Data Catalog search syntax

This document describes the syntax for Data Catalog search queries.

Simple predicates

In its simplest form, a search query comprises a single predicate. For example, the predicate foo matches the following Data Catalog entities:

  • An entity with a description This is the foo script.
  • An entity with the name foo.bar.

Qualified predicates

You can qualify a predicate by prefixing it with a key that restricts the matching to a specific piece of metadata. For example, name:foo will select entities whose names match the predicate foo.
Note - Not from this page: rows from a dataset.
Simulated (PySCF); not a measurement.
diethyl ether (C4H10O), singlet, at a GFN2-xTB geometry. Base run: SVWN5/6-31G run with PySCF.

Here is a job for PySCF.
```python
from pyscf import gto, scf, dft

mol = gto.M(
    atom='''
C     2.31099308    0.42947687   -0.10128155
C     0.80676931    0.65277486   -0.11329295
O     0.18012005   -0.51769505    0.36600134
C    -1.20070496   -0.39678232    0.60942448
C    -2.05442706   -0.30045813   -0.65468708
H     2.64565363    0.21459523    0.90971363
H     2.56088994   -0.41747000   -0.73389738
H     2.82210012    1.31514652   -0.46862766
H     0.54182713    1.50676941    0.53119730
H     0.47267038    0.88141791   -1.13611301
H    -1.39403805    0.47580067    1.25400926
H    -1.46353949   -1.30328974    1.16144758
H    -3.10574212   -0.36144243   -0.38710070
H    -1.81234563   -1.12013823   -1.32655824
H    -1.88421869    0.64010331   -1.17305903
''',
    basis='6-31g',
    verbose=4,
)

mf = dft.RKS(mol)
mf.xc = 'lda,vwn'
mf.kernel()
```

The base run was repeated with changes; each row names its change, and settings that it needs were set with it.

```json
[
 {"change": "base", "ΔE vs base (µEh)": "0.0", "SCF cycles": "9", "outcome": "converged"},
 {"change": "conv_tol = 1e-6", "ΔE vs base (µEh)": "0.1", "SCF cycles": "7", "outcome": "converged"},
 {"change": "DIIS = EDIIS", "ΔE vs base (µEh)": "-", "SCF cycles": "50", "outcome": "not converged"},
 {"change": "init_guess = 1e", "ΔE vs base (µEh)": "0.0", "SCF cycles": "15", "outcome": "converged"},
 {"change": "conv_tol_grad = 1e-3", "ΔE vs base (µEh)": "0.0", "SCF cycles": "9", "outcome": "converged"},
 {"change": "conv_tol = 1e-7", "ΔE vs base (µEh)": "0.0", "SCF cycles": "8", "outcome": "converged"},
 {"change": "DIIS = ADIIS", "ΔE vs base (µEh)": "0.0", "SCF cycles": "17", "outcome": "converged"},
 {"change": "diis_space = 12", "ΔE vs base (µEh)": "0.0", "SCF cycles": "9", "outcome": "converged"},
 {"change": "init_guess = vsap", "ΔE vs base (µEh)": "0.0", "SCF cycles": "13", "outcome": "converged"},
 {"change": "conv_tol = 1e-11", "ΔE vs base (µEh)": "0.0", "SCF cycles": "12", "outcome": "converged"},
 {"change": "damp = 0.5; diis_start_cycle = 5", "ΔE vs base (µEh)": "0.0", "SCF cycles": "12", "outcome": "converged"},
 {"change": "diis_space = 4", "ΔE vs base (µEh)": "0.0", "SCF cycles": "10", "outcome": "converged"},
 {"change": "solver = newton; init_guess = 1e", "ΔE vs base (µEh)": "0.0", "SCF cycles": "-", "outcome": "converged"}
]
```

Data Catalog supports the following qualifiers:

Qualifier Description
name:x Matches x as a substring of the data asset ID.
displayname:x Match x as a substring of the data asset display name.
column:x Matches x as a substring of the column name in the schema of the data asset.
description:x Matches x as a token in the data asset description.
labels:bar Matches BigQuery data assets that have a label (with some value) and the label key has bar as a substring.
labels:bar:x Matches x as a token in the value of a label bar attached to a BigQuery data asset.
type=<type> Matches data assets of a specific object type or subtype. Subtypes can be added with the format <type>.<sub-type>.
Types and subtypes include:
  • type=table matches all tables.
  • type=dataset matches all BigQuery datasets.
  • type=table.view or type=view matches all views.
  • type=tag_template matches all tag templates.
  • type=entry_group matches all entry groups.
  • type=data_stream matches all Pub/Sub topics.
projectid:bar Matches data assets within Cloud projects that match bar as a substring in the ID.
orgid:bar Matches data assets within Cloud organizations that match bar as a substring in the ID.
system=<system> Matches all data assets from a specified system.
Systems include:
  • system=bigquery matches all data assets from BigQuery.
  • system=cloud_pubsub matches all data assets from Pub/Sub.
  • system=data_catalog matches all data assets created in Data Catalog.
tag:x Matches data assets where x matches any substring in <tag_template_project_id>.<tag_template_id>.<tag_field_id>.
Examples:
  • tag:data_owner matches data assets that have the data_owner tag.
  • tag:data_gov_template matches data assets that have been tagged with the data_gov_template tag template.
  • tag:mycloudproject.data_gov_template matches data assets tagged with the data_gov_template template in the mycloudproject project.
tag:key:val Matches key in any substring of the tag field ID, tag template ID, or Cloud project ID of a tag template. Matches val as a token in the tag value of the key when the tag field is of type string. Matches val exactly to the tag value of the key when the tag field value is of type boolean or enum or double.
Permitted operators:
  • string: ":"
  • boolean and enum: "="
  • double: "=", "<", ">", "<=", ">="
  • timestamp: ":", "=", "<", ">", "<=", ">="
Examples:
  • string: tag:data_owner:@mail.com matches data assets that have @mail.com values.
  • boolean: tag:data_gov_template.hasPII=true matches hasPII boolean tags in the data_gov_template that are true.
  • enum: tag:certification_level_1=HIGHEST.
  • double: tag:datascore=9 matches data assets with datascore double tags that have value 9.
  • timestamp: tag:expiredDate:2019-01-01 matches data assets that have an expiredDate tag of 2019-01-01.
  • timestamp: tag:expiredDate<2019-02 matches data assets that have an expiredDate tag prior to 2019-02-01T00:00:00.
createtime Finds data assets that were created within, prior to, or after a given date or time.
Examples:
  • createtime:2019-01-01 matches data assets created on 2019-01-01.
  • createtime<2019-02 matches data assets created prior to 2019-02-01T00:00:00.
  • createtime>2019-02 matches data assets created after 2019-02-01T00:00:00.
updatetime Finds data assets that were updated within, prior to, or after a given date or time.
Examples:
  • updatetime:2019-01-01 matches data assets updated on 2019-01-01.
  • updatetime<2019-02 matches data assets updated prior to 2019-02-01T00:00:00.
  • updatetime>2019-02 matches data assets updated after 2019-02-01T00:00:00.
policytag:x Match x as a substring of the policy tag display name. Finds all assets using matching policy tag or its descendants.
policytagid=x Matches x as a policy tag or taxonomy ID. Finds all assets using matching policy tag or its descendants.

Logical operators

A query may be comprised of several predicates with logical operators. If you don't specify an operator, logical AND is implied. For example, foo bar returns entities that match both predicate foo and predicate bar.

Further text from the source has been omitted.